The Political Imperative: Surviving and Thriving in Power Dynamics at Work

December 15, 2025 Micheal Stratton
The Political Imperative: Surviving and Thriving in Power Dynamics at Work

By Micheal Stratton, Professor of Management at the American University in Bulgaria

When I recently spoke with employers, AUBG alumni, and Executive MBA students about power dynamics at work, I began with a simple question: What’s the first word that comes to mind when you hear the words “power” and “politics”? The reactions in the room were telling and familiar.

We see organizational politics in our everyday lives, but it’s often viewed with a negative connotation. Many of us wouldn’t even want to acknowledge our skills in this area of management and leadership in our CVs.

The challenge, then, is not whether power and politics exist, but whether we are willing to engage with them consciously. That requires reframing them as skills to be learned, not flaws to be denied.

AUBG Professor Micheal Stratton Giving an Executive MBA Lecture on Power Dynamics at the Workplace

AUBG Professor Micheal Stratton Giving an Executive MBA Lecture on Power Dynamics at the Workplace

The last dirty word

Rosabeth Moss Kanter, a retired Harvard professor, once said, “Power is America’s last dirty word. It is easier to talk about money – and much easier to talk about sex – than it is to talk about power.”

Kanter’s observation (1979) rings as true today as it did over four decades ago. People who have power often deny it; those who want it try not to appear hungry for it; and those who engage in it try to do it carefully and secretly (other than the narcissists and bullies who want nothing but control).

So why do we tend to avoid it and how does that avoidance manifest? I believe we can outline several reasons for that. First, many of us see politics as dangerous, posing a risk to our reputation, credibility, or safety at work. Second, we dismiss it as game play, a distraction from “real work.” For some, denying such politicking is a badge of honor. Third, we fear that political behavior is inherently unethical, associated with self-gain, backstabbing, or favoritism. And finally, many hold onto the belief that “my work should speak for itself,” and that engaging in politics would somehow tarnish a high-performance image.

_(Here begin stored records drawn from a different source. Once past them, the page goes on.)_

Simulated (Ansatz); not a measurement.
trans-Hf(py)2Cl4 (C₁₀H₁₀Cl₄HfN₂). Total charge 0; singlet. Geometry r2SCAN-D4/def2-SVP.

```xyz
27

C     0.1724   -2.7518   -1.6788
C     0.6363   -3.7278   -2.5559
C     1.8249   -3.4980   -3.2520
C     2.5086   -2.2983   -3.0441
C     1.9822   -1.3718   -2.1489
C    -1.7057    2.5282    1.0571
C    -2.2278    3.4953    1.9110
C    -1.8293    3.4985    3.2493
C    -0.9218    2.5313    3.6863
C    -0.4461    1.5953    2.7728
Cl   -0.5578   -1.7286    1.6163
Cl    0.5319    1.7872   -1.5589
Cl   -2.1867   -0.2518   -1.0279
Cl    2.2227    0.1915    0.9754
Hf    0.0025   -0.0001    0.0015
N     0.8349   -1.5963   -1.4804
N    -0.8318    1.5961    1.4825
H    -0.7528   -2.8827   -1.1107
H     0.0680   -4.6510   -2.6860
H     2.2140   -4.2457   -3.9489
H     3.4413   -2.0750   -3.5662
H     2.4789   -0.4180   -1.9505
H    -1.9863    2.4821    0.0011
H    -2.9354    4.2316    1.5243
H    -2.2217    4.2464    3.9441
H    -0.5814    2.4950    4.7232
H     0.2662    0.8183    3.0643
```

At its core, organizational politics is simply our effort to influence decision-making and protect our agenda. Everyday actions, such as “taking something offline” with a boss, pitching ideas before a meeting, or “just having a chat” with someone who can help, are all political activities. Power play is everywhere.

So let me say the quiet part out loud: we need to learn how to navigate power dynamics, and how to advance our agendas responsibly. I argue that we should both acknowledge it and embrace it – but carefully and with a strategic mindset.

Get in the game, but be prepared

Power play can feel scary and intimidating, but it can also be freeing – it allows us to enact positive change and open new opportunities. Yet many of us have a visceral reaction to power and politics, seeing them as “cringe,” manipulative, or self-serving, often because we’ve witnessed destructive behavior.

But when we dismiss politics as inherently negative, we ignore how organizations really function. This has serious consequences. When you avoid building relationships strategically or when you believe your work should “speak for itself,” you’re not avoiding politics – you’re simply ceding influence to others who may know the vital importance of building political capital.

In reality, everyday constructive actions are political: meeting stakeholders for coffee before a presentation, joining cross-functional projects to build relationships, or advocating for resources by aligning your request with organizational priorities. Research shows that individuals with political skills, such as social astuteness, audience adaptation, sincerity, and networking, earn higher evaluations, promotions, and satisfaction. Also, leaders with strong political skills have more effective teams. These leaders use their savvy to network, build alliances, and garner resources for their team and organization – this ensures teams have the support and resources needed to perform.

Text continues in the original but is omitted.